Fashion becomes a victim of its own oversharing

Marc Jacobs was accused of cultural appropriation for putting faux dreadlocks on white models at his New York Fashion Week show.
Marc Jacobs was accused of cultural appropriation for putting faux dreadlocks on white models at his New York Fashion Week show. PHOTO: AGENCE FRANCE-PRESSE

We all know about the trends that come out of the four-week circus of shows otherwise known as fashion month. We know about the colours and silhouettes that will shape what we wear in seasons to come.

But there's something else that fashion month occasionally produces: a lesson. It's potentially more worthy of attention than the preponderance of, say, fuchsia.

And so it was this season. The collections, and all the discussion that defined them, were practically a cautionary tale about the downside of the Web.

I'm not talking about the dark side of the Web: the lawless digital underground where humanity's worst impulses can be indulged. Nor am I talking about the trolling that occurs on social media, when anonymous or masked people vent their frustrations on others. I'm talking about the insidious slippery slope of oversharing. This season, for fashion, the consequences sent us tumbling.

It began with the confusion created by the lag between what happens on the runway and is immediately available for visual consumption and the point when said products become available for actual consumption - a six-month gap. Retailers cited it (live-streaming and Instagram) as the culprit for falling sales: People see a dress, they want it but can't get it, they move on.

This in turn gave rise to the mess last season when some labels such as Tommy Hilfiger and Burberry switched to a "see now, shop now" model, meaning they showed fall instead of spring. But then, many did not, so it was unclear where we were or when we were.

Then there was the Marc Jacobs cultural appropriation controversy that concluded New York Fashion Week - which involved his use of pastel-coloured yarn dreadlocks on his models and spurred all sorts of upset and which, like the Valentino cornrow controversy last year or the Junya Watanabe immigrant hoo-ha of the same season, was caused in part by the runway images being immediately loaded up into the ethosphere.
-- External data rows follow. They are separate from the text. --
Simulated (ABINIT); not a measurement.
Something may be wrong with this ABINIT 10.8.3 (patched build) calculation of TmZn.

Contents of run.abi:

There, they were interpreted in a vacuum, without context or backstory, allowing everyone to leap to the most negative conclusions - which, let's be honest, everyone did. The Web is not a generous place.

Next, in Milan, came the Gigi Hadid drama. The model was accosted by a Ukrainian rabble-rouser named Vitalii Sediuk after leaving the Max Mara show (where she had been widely snapped and shared). He said he wanted to protest against the rise of a "celebrity" model - read: one as famous for her 24 million Instagram followers as for her profile - to high fashion status.

Then, in Paris, Kim Kardashian West was robbed. She was locked in her bathroom and relieved of millions of dollars of jewellery and other goods. All her social media activity was blamed for the theft, in part by fashion insiders (in a mean way) and in part by Kardashian West herself (in a self-castigating way).

She and everyone who saw her were sharing not only her jewellery but also her movements online for pretty much all to see and record. Who needs satellite tracking when you have social media?

Early this month, there was the Hedi Slimane footnote - the former YSL designer unleashed a tweet storm worthy of hip hopper Kanye West after having been effectively silent on Twitter for several years.

Slimane was upset because some critics (not me) reviewing the Saint Laurent show suggested his successor, Anthony Vaccarello, was putting the "Y" back in "YSL" after he had taken it out, when in fact he had simply re-christened the ready-to-wear line Saint Laurent during his tenure (a name that will continue under Vaccarello's leadership) and the brand itself had always remained YSL.

In other words, nothing had changed, which was a fair point. But Slimane's sudden untrammelled emergence and bizarre use of the third person made him look like a sore loser in a game of brand musical chairs, rather than someone trying to correct the record.

For an industry that once thrived on, and was defined by, elitism, fashion has become awfully transparent. Make a product: Boom! Show it to the world. Have a show: Click! Everyone in attendance or on the runway is revealed. There's almost no mystery any more. And rarely do people stop to ask themselves if the long-term payoff for the quick post is worth it.

You can understand why. The user maw is ravenous and needs to be filled.

At least, that's how it seems. The pressure for the new and the constant online is endless, in part because eyeballs are so unpredictable: You never know when someone is going to tune in. Hence, the theory goes, you need to constantly provide output to be there when they do. Volume trumps selectivity.

But after a while, there's not enough real content to provide, so you use whatever is at hand: the reflective blankets at Givenchy given out to keep guests warm; the celebrity across the aisle scratching his nose; anything and everything you make. And you justify it by saying that you are bringing your followers into the experience, democratising access - that this is a good thing.

Yet, just because you have taken a picture does not mean you have to share it with the world. Just because you have created a product does not mean everyone must see it ASAP.

This occurred to me at the Celine show when, bored and waiting for it to start, I saw designer Phoebe Philo's daughter with two friends. I took a picture, as one does. I thought: How sweet. I will post it.

Then I thought: She is here, not even in a public place (there are so many people at fashion shows we tend to forget they are invitation-only events), to support her mother. It does not mean she is fair game. I wouldn't want my underage kids online without my permission. Why should we assume Philo would?

I didn't post the picture. But it was a close call. And somewhere in my heart, I confess, I still felt as if it were a missed opportunity - which is shameful to admit.

I do so because the truth is that not one of us is immune to the pressure to fill the limitless space of the Internet.

But all this direct communication that was dangled so enticingly not that long ago - when fashion first realised the digital world represented an opportunity, not an enemy - is a more complicated, nuanced thing than anyone realised.

Used well, it is a powerful tool. Used not irresponsibly exactly but without consideration perhaps, it can be dangerous. Sometimes a selective drip is more effective than an open tap.

Fashion has not done anything irreparable yet. But it might. We (by that, I mean brands and the people who would be brands) should all stop and think before we post. In that pause, elegance lies.